NCAA Looks to Prevent Boosters From Using the Name, Image and Likeness Rules As a Disguise for ‘Pay for Play’
After taking it off the table for so many years and avoiding the issue, the National Collegiate Athletic Association (NCAA) finally relented and allowed student-athletes to profit off their name, image, and likeness (NIL).
Now, with boosters involved in negotiating these NIL deals, the NCAA will be cracking down on those who should not be offering pay for play by the standards of the league.
According to CBS Sports, the NCAA is making plans to crack down on boosters funding the name, image, and likeness payments, which were traditionally violations of NCAA rules before the changes took place.
NCAA Council chairman Shane Lyons spoke to CBS Sports about why the association’s ruling body is motivated to make sure boosters aren’t paying the players. They feel it can become a burgeoning scandal of “pay for play” disguised as NIL payments.
“How are they having conversations [with athletes]? They’re boosters,” Lyons said during the Fiesta Summit, a series of conference spring meetings, on Tuesday. “We’ve never let boosters be involved in the recruiting process. Where did it go off the tracks? … The collectives are boosters.”
There are now collectives of boosters, estimated to be more than 100. Some of the people heading the collectives are well known to both coaches and administrators.
One of them, John Ruiz Jr., is a University of Miami alumnus and billionaire who leads a University of Miami collective and has become the face of the NIL-collective issue.
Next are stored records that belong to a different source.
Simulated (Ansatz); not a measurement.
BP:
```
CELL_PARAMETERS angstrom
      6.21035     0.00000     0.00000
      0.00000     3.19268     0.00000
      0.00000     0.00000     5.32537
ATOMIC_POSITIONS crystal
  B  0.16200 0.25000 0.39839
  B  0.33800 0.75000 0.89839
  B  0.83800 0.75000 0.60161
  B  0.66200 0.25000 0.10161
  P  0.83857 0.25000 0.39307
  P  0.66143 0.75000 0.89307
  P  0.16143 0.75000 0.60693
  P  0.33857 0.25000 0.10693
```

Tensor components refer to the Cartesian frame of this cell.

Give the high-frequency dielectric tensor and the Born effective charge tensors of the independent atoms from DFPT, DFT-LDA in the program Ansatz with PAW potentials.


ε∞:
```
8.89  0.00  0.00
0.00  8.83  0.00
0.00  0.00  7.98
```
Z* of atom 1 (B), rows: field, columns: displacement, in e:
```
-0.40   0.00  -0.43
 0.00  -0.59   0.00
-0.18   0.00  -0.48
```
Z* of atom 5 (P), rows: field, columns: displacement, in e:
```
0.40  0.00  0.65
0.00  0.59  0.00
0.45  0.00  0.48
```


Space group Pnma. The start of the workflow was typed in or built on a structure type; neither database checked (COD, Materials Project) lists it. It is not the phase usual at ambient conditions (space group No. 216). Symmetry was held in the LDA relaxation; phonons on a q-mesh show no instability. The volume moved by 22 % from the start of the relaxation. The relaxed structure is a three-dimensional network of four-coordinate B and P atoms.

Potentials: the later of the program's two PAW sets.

Per the rules of the NCAA, boosters are not allowed to pay players or be included as part of a university’s recruiting process. The NCAA’s definition says that boosters act as “representatives of a school’s athletic interests.” That means that this extends to supporters who have made financial contributions to a school’s athletic department, arranged for employment of athletes, and/or assisted in providing benefits to athletes or their families.
Although he states he hasn’t heard directly from the NCAA about any violations, he told CBS Sports, “My platform is very consistent with all the rules with NCAA and state law. We probably have a more robust compliance system than the schools or the NCAA itself. I’m extremely comfortable. This is totally kosher. We have legitimate companies.”
There have been reports of boosters from various schools offering NIL deals to potential students instead of companies offering the deals. A rules subcommittee of the NCAA Transformation Committee is presently analyzing some of these agreements.
Since the change to allow students to be compensated debuted on July 1, 2021, the nine months after the official change have lived up to predictions of the recruiting terrain becoming the wild, wild West.